Using Clustal W on RCC Resources

Running Clustal W on the HPC

The gnu module must be loaded before running Clustal W. Then to begin working with Clustal W, simply run the command clustalw and a command-line interface with prompts will run. From this interface, you can run your Clustal W job. You can also specify a list of options and files to run Clustal W with in non-interactive mode. This can be done using clustalw -[OPTIONS] FILES. Detailed documentation on the options and inputs available for use with Clustal W can be found by typing clustalw -help. For more information, please refer to the official website.
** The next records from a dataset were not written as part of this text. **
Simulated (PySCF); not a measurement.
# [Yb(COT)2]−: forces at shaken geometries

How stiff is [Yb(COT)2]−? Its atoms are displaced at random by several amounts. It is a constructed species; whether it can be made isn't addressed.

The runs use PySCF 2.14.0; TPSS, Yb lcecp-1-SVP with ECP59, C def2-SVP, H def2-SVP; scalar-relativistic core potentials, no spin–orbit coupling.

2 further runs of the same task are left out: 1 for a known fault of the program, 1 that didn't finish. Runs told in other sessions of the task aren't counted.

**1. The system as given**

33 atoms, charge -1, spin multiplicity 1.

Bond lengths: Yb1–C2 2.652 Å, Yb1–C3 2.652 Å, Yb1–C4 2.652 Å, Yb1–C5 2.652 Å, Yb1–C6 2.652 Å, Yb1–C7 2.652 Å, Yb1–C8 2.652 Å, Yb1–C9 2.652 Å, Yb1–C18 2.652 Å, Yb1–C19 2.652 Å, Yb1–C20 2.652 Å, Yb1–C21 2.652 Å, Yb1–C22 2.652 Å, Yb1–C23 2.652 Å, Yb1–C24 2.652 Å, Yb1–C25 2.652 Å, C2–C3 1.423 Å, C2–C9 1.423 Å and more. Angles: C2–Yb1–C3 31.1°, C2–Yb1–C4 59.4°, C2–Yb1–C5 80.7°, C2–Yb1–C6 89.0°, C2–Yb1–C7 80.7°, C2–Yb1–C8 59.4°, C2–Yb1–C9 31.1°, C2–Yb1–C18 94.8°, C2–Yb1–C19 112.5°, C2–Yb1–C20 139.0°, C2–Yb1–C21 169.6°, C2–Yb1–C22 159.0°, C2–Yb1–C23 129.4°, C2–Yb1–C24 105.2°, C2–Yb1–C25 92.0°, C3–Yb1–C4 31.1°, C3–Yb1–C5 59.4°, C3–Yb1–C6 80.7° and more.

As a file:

The following is a basic example run of the program. Replace TEST with the name of your sequence file. Note that without specifying an output format, you will get a default output file which has the same name as the input file with a different file extension (.aln).

$ module load gnu
$ clustalw TEST.fa

Running Clustal W in Parallel

It is also possible to run Clustal W in parallel with OpenMPI. In order to do this, the GNU OpenMPI module is required and must be loaded first.

Below is an example Slurm script to run Clustal W, again using the default output parameters. The script must be saved with the .sh extension.

#!/bin/bash
#SBATCH -J clustalTest # Rename to better describe your specific job
#SBATCH -n 4
#SBATCH -t 1:00:00
#SBATCH -p genacc_q

module load gnu openmpi

srun clustalw TEST.fa

Then submit your script using the following command, replacing YOURSCRIPT with the name of your script file:

$ sbatch YOURSCRIPT.sh